For the first time, a team of researchers at the California Institute for Telecommunications and Information Technology (Calit2), have designed a 9-panel, 3-D visualization display from HDTV LCD flat-screens developed by JVC.

The technology, dubbed "NexCAVE," was inspired by Calit2’s StarCAVE virtual reality environment. The StarCAVE’s pentagon shape and 360-degree views make it possible for groups of scientists to venture into worlds as small as nanoparticles and as big as the cosmos.

"It’s always been our dream to make a projector-free LCD flat panel CAVE," says Tom DeFanti, Calit2 Research Scientist. "The trick was to get the form of the huge StarCAVE into the space of a living room. We took a speculative leap by overlapping 9 panels, and it turned out better than we thought."

When paired with polarized stereoscopic glasses, the NexCAVE’s modular, micropolarized panels and related software will make it possible for a broad range of scientists — from geologists and oceanographers to archaeologists and astronomers — to visualize massive datasets in three dimensions, at unprecedented speeds and at a level of detail impossible to obtain on a myopic desktop display.

The NexCAVE’s data resolution is close to human visual acuity (or 20/20 vision). The 9-panel, 3-column prototype that the team developed for Calit2’s VirtuLab has a 6000×1500 pixel resolution, while the 21-panel, 7-column version boasts 15,000×1500-pixel resolution.

"The NexCAVE’s technology delivers a faithful, deep 3-D experience with great color saturation, contrast and really good stereo separation," explains DeFanti. "The JVC panels’ xpol technology circularly polarizes successive lines of the screen clockwise and anticlockwise and the glasses you wear make you see, in each eye, either the clockwise or anticlockwise images. This way, the data appears in three dimensions. Since these HDTVs are very bright, 3-D data in motion can be viewed in a very bright environment, even with the lights in the room on”.

The NexCAVE’s LCD screens are scalloped "like turtle shells," which allows the screens’ bezels (frames) to be minimized by half because the screens are tucked behind one another.

DeFanti and his colleagues developed the NexCAVE technology at the behest of Saudi Arabia’s King Abdullah University of Science and Technology (KAUST), which established a special partnership with UC San Diego last year to collaborate on visualization and virtual-reality research.

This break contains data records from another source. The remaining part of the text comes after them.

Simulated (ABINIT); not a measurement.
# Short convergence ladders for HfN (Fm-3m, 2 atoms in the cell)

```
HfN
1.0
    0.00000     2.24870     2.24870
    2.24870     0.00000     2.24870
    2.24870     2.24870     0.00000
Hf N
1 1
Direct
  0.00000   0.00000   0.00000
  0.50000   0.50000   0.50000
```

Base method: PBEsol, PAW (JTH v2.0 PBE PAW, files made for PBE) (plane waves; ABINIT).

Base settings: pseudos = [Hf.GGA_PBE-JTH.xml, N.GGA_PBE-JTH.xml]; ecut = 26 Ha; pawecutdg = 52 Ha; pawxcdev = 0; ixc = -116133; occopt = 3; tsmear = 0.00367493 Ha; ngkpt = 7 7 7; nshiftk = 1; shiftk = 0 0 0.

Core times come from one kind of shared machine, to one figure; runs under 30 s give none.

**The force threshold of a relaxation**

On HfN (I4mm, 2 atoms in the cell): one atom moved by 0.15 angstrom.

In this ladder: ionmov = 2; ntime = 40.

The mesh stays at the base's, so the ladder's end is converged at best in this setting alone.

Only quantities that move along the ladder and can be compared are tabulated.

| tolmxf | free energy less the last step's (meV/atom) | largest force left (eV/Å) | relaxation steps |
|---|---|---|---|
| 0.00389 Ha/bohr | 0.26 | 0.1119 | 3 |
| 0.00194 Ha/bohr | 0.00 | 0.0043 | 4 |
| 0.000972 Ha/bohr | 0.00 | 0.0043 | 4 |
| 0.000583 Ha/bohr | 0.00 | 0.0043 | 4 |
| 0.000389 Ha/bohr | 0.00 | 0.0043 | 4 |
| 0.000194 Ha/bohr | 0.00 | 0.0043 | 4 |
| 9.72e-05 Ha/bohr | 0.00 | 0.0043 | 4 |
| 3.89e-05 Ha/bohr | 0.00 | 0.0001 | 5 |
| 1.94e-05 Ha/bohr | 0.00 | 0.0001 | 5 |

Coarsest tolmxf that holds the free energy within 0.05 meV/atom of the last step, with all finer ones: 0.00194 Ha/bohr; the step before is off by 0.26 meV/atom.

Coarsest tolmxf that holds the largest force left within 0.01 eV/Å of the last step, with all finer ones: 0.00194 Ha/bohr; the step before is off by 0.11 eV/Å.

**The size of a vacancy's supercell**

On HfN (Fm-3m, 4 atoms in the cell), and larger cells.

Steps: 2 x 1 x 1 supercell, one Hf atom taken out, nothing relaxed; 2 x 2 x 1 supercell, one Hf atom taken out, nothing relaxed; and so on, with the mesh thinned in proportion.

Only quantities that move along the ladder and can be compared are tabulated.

The KAUST campus includes a Geometric Modeling and Scientific Visualization Research Center featuring a 21-panel NexCAVE and several other new visualization displays developed at Calit2.

According to DeFanti the team’s next goal is to make a screens that won’t require the use of special glasses. "And someday we hope to have organic LED screens with no bezels,” he concludes.